You've already learned much, but don't stop doing so after today. Continue to pay attention to your government and what it does - watch your president and Congress—learn about your federal and state courts. Both Judge Zouhary and I hope you will be called to serve on a jury and see first-hand how our legal system operates. As judges, we are proud to serve a country founded on the rule of law and equal justice for all. Please register to vote because voting is a fundamental way to show your patriotism.

Do not be afraid to enjoy your native cultures. Practice whatever faith you believe and respect the rights of others to do the same. By sharing your background and experiences with your fellow citizens and living a good life, you will make our country better, stronger and richer.

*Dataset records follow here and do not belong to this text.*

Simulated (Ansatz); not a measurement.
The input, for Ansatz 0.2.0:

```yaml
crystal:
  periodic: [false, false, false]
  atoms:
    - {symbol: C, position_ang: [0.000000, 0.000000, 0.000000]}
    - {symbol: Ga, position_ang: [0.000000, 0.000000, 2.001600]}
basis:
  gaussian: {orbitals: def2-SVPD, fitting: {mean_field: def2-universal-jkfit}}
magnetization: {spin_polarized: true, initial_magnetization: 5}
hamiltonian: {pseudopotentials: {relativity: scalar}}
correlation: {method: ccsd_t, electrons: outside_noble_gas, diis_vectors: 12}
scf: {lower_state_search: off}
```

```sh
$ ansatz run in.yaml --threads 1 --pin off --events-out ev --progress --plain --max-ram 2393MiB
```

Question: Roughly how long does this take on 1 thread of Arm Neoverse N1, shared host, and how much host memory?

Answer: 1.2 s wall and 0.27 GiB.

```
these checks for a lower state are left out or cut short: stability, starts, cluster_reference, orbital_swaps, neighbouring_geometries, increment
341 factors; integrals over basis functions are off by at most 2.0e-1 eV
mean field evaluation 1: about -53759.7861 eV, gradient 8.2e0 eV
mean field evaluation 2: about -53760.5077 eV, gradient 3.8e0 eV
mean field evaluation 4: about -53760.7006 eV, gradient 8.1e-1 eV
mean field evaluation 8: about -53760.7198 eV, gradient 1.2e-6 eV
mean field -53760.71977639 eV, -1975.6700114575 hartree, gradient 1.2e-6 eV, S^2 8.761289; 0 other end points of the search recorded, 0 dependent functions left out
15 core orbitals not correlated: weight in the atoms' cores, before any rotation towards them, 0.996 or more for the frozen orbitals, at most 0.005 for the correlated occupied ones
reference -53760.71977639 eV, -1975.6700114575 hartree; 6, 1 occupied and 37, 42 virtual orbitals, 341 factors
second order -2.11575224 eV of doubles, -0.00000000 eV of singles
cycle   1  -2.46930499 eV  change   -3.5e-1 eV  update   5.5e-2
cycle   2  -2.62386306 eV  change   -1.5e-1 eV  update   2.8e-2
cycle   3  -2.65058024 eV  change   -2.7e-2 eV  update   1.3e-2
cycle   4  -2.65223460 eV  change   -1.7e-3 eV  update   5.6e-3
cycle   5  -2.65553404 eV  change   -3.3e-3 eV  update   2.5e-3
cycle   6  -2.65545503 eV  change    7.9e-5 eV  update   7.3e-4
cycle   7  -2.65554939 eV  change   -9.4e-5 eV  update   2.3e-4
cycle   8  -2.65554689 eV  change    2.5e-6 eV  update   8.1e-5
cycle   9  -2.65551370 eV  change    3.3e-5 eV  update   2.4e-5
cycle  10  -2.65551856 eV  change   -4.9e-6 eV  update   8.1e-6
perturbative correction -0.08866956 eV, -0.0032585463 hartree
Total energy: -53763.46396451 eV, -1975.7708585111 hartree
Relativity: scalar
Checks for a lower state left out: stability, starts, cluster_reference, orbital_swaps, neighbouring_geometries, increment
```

Today is a momentous day. This matter of taking American citizenship and becoming part of the American people is not like getting a driver\'s license or changing apartments or putting on a new suit of clothes. Instead, this is a permanent and very serious thing. We Americans are bound together as a family, united not by blood ties, but by common ideals, common language, common history — what President Abraham Lincoln once called the \"mystic chords of memory.\" That common history is now yours and we are glad you are now fully part of it. You are citizens of the United States of America!

And so, dear fellow citizens, we welcome you and celebrate with you as the newest members of our American family. We ask only that you honor, protect and hold your new country dear; she has opened her arms lovingly to you. May you and your families always be blessed, and let us ask God to bless our America!